A Shopping List:
Cookbooks You Can Read
by Danielle L. Parker
Gary Chassman, Culinaria: The United States — The hardback versions are enormous, colorful, coffee-table books you will want to read — and it will take months — propped up to take the weight off. The paperback versions, though still heavy, can be used in the kitchen. The United States edition is a fabulous overview of our national cuisine and customs by geographical region. I heartily recommend every edition in this series. I own the editions for France, Russia, Spain, Italy, Germany and the Caribbean. There are now editions for China, Hungary and Southeast Asia as well.
Lillian Langseth-Christensen, Gourmet’s Old Vienna Cookbook — I love everything Lillian Langseth-Christiansen wrote. I used to look forward to her articles in the great, sadly defunct Gourmet magazine. This book is a time-traveling memoir with good recipes.
Walter Staib, The City Tavern Cookbook: Recipes from the Birthplace of American Cuisine — Want to know what our Founding Fathers ate? Find out the reason those waistcoats were strained. This book is a great dive into history. The hearty traditional recipes are colorfully presented, one per page, and have been adapted with no “First, catch a chicken...” Not cooking lite, but who cares? Good for festive occasions.
The National Council of Negro Women, The Black Family Reunion Cookbook — The recipes were good enough I considered claiming descent from Thomas Jefferson so I could crash the party. Homey reminiscences make up most of the non-recipe reading material. Someone, please adopt me as your red-headed stepchild. I am willing to wash dishes. And I will need the exercise.

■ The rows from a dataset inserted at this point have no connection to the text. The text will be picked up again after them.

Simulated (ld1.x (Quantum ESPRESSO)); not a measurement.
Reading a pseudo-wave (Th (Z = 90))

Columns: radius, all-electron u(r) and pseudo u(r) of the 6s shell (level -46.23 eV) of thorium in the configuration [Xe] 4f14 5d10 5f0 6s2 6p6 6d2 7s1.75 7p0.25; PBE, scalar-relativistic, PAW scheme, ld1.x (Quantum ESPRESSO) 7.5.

Elisabeth David, A Book of Mediterranean Food — Okay, so I bought the Folio edition because it was pretty. My edition did have charming illustrations, and I’m a sucker for slipcovers. The book, written post-War during a bad time, is a time-traveling travelogue. The recipes themselves need some careful reading, but if you ever wanted to know what they cook in that little village down on the coast, and some gossip about that little village, here you are. As someone who loves the taste of olive oil, and can knock back retsina as well as any table-dancing Greek, this book was just my thing.